Skip to main content
Version: Next

Maintenance

Update Policy

For new features and breaking changes we create a new minor release of metal-stack. For every minor release we present excerpts of the changes in a corresponding blog article published on metal-stack.io.

It is not strictly necessary to cycle through the patch releases if you depend on the pure metal-stack components. However, it is important to go through all the patch releases and apply all required actions from the release notes. Therefore, we recommend to just install every patch release one by one in order to minimize possible problems during the update process.

In case you depend on the Gardener integration, especially when using metal-stack roles for deploying Gardener, we strongly recommend installing every patch release version. We increment our Gardener dependency version by version following the Gardener update policy. Jumping versions may lead to severe problems with the installation and should only be done if you really know what you are doing.

info

If you use the Gardener integration of metal-stack do not skip any patch releases. You may skip patch releases if you depend on metal-stack only, but we recommend to just deploy every patch release one by one for the best possible upgrade experience.

Releases

Before upgrading your metal-stack installation, review the release notes carefully - they contain important information on required pre-upgrade actions and notable changes. These notes are currently shared via a dedicated Slack channel and are also available in the release on GitHub. Once you are prepared, you can deploy a new metal-stack version by updating the metal_stack_release_version variable in your Ansible configuration and trigger the corresponding deployment jobs in your CI.

metal-stack offers prebuilt system images for firewalls and worker machines, which can be downloaded from images.metal-stack.io. In offline or air-gapped setups, these images must either be synced into the partition-local image-cache after they were added to the metal-api or be manually downloaded in advance and uploaded to your local S3-compatible storage. Ensure that the image paths and metadata are correctly maintained so the system can retrieve them during provisioning. If you are using metal-stack in combination with Gardener and you do not run pre-production stages, we advise running some basic functional tests after upgrading metal-stack to ensure the installation is in a fully functional state (e.g. reconciling a bunch of shoot clusters with evaluation purpose, creating and deleting a shoot cluster).
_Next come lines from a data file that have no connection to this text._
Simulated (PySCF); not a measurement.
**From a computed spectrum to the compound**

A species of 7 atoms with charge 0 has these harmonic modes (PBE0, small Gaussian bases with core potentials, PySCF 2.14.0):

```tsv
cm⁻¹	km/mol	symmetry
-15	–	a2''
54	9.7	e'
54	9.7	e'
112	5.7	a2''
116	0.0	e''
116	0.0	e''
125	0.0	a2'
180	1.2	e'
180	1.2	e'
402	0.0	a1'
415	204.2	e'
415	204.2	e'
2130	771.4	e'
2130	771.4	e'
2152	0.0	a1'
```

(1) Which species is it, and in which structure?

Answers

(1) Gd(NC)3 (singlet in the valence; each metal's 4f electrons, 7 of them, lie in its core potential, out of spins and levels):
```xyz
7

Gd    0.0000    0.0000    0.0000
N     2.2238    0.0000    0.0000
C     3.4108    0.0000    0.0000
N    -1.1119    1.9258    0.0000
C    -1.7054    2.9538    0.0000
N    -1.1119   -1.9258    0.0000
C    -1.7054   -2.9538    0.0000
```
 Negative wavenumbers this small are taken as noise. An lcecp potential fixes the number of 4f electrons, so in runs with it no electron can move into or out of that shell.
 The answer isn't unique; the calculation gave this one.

metal-images for firewalls and worker nodes follow independent release cycles, typically driven by the need for security patches or system updates. When new images are made available, the machines must be re-provisioned to apply the updates. When using metal-stack in a Kubernetes context, this results in a rolling update of the cluster worker groups. In a Gardener setup, image updates can be triggered by referencing the new image in the shoot spec.

Because all outbound traffic passes through the firewall node, this results in a short downtime of around 30 seconds. This interruption only occurs if the firewall image has actually changed. The process works as follows: a new firewall node is provisioned and configured in parallel with the existing one. Once setup is complete, traffic is switched over to the new node, and the old firewall is then decommissioned. This minimizes disruption while ensuring a seamless transition.

The worker nodes are rolled out one after the other and, if possible, the containers are redistributed to the machines that are still available. However, for unclustered stateful workloads like databases, temporary disruptions may occur during node restarts.

Firmware Updates

Firmware updates are intentionally not part of the automated machine lifecycle, since firmware handling is too vendor-specific for stable automation. Updating server firmware is an administrative task that must be performed manually by operators. The corresponding API endpoints are restricted to admin users.

Repurposing Hardware

metal-stack assumes a fully automated server landscape. Using servers managed by metal-stack for other purposes is not supported. To repurpose hardware, the machines have to be decommissioned, removed from the metal database and physically relocated out of the partition before they can be reused outside of metal-stack. When machines are decommissioned, metal-hammer wipes their disks to prevent data leakage.

Rollback

metal-stack employs forward-only database migrations (e.g., for RethinkDB), and each release undergoes thorough integration testing. However, rollback procedures are not included in test coverage. To maintain data integrity and system reliability, rolling back a full release is not supported and strongly discouraged. In the event of issues after an upgrade, it is possible to downgrade specific components rather than reverting the entire system.

Backup and Disaster Recovery

The databases of the metal control plane are continuously backed up by the backup-restore-sidecar, which pushes the backups to S3-compatible object storage. When a database starts up with an empty state, the sidecar automatically restores the most recent backup. Restoring a specific backup point manually is also supported, see the manual restore documentation.

The following table summarizes the recovery approach for common disaster scenarios:

ScenarioRecovery Approach
Control plane database lossRestore the databases from the backups on the object storage, redeploy the control plane via CI/CD
Partition lossRebuild the partition using the partition Ansible playbooks
Switch failureMount a replacement switch and re-run the partition Ansible playbooks (the topology is redundant, so a single switch failure does not cause an outage)

During recovery, the metal-stack version referenced in the deployment Git repository is deployed — not the latest release. This ensures that the environment returns to its pre-outage state. Operators trigger this redeployment manually through the CI pipeline.

Backup of local machine storage is not covered by metal-stack. Machine/Disk failure will lead to data loss. To mitigate this a clustered storage system can be used to replicate data across multiple machines in multiple failure domains (e.g. machines, racks, partitions). In addition, we recommend automated and monitored backups and regular restore drills.